Training a robust generic model is an interesting task; however, when you want to customize your Machine Translation model to observe the terminology and style of a certain domain or client, Domain Adaptation comes to life. In previous posts, we discussed several approaches to Domain Adaptation. In this post, we are going to concentrate on a very effective approach called Mixed Fine-Tuning.
Fine-tuning an NMT model usually consists of two steps:
- Building a baseline NMT model, e.g. a generic model.
- Continuing training the baseline NMT model on an in-domain dataset.
However, fine-tuning in this way can lead to “catastrophic forgetting”, i.e. the model overfits the in-domain data, starts forgetting the information learned from the baseline data, and loses generalization. So in practice, when you compare its quality to the baseline model, the in-domain model would give a better BLEU score and human evaluation for translation of sentences similar to the in-domain dataset, but worse BLEU score for out-of-domain sentences.
Solution: Unlike plain fine-tuning, in the Mixed Fine-Tuning approach (Chu et al., 2017), you randomly sample a portion from the generic data you used to train the baseline model, and use it during the fine-tuning step along with the in-domain dataset. Over-sampling the in-domain data is the main trick.
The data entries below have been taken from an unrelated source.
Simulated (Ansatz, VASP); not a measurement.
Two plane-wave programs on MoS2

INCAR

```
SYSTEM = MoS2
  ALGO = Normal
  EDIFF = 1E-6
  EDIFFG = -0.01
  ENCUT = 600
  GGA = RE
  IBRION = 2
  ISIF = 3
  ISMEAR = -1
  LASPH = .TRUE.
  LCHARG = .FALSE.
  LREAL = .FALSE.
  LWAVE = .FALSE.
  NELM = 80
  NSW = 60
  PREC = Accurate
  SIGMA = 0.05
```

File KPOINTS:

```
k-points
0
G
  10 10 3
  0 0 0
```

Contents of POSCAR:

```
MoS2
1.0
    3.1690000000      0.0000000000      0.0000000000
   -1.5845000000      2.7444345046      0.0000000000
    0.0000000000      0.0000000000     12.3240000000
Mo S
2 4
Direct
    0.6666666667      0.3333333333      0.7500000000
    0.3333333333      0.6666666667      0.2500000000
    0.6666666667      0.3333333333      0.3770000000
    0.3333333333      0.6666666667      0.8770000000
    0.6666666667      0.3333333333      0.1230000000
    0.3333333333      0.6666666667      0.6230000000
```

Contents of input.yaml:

The training procedure of the Mixed Fine-tuning approach is as follows:
- Train a baseline NMT model on out-of-domain data until convergence.
- Continue training the NMT baseline model on a mix of in-domain and out-of-domain data (by oversampling the in-domain data) until convergence.
In NMT tools, such as OpenNMT and MarianMT, dataset weights can be used to replicate over-sampling.
Dataset #1: 1,000,000 sentences
Dataset #2: 100,000 sentences
Use weights 1:10 so that the training takes 1 sentence from the bigger generic dataset, and 10 sentences from the smaller in-domain dataset.
Dataset #1: 1
Dataset #2: 10
In this example, we sequentially sample 1 example from Dataset #1, and 10 examples from Dataset 2, and so on. By giving Dataset #2 a higher weight, the model can learn the style and terminology from the in-domain dataset while still be able to generalize, i.e. output high-quality translations for out-of-domain sentences.
Further notes on the Mixed Fine-tuning approach (feel free to experiment with something different, though!)
- The approach works well for in-domain datasets between 50k and 500k. For very small in-domain datasets, this approach might not work well; for very big in-domain datasets, you might want to try different weights.
- If your baseline training data is too big, you randomly extract 10 times the size of the in-domain data.
- If both the generic and in-domain data are available before training the baseline, we build the vocabulary and SentencePiece models on all datasets, both generic and in-domain datasets.
- During fine-tuning, we extract a dev/validation dataset from the in-domain dataset only.
- After fine-tuning, we use two test datasets, one that we used for the out-of-domain baseline, and one extracted from the in-domain dataset, to make sure the model works in both cases.
- To alleviate “catastrophic forgetting” on generic data, consider averaging the baseline model with the fine-tuned model.
The most important value of the Mixed Fine-tuning approach is that this fine-tuned NMT in-domain model still works well on both in-domain data and general/out-of-domain data.
It is worth mentioning that we have successfully applied the Mixed Fine-Tuning approach, proposed by Chu et al. (2017), at production-level scenarios in the industry. We also employed it in a number of our Domain Adaptation and Low-Resource NMT papers such as Haque et al. (2020) in combination with other approaches, through which we won the first place at ICON 2020.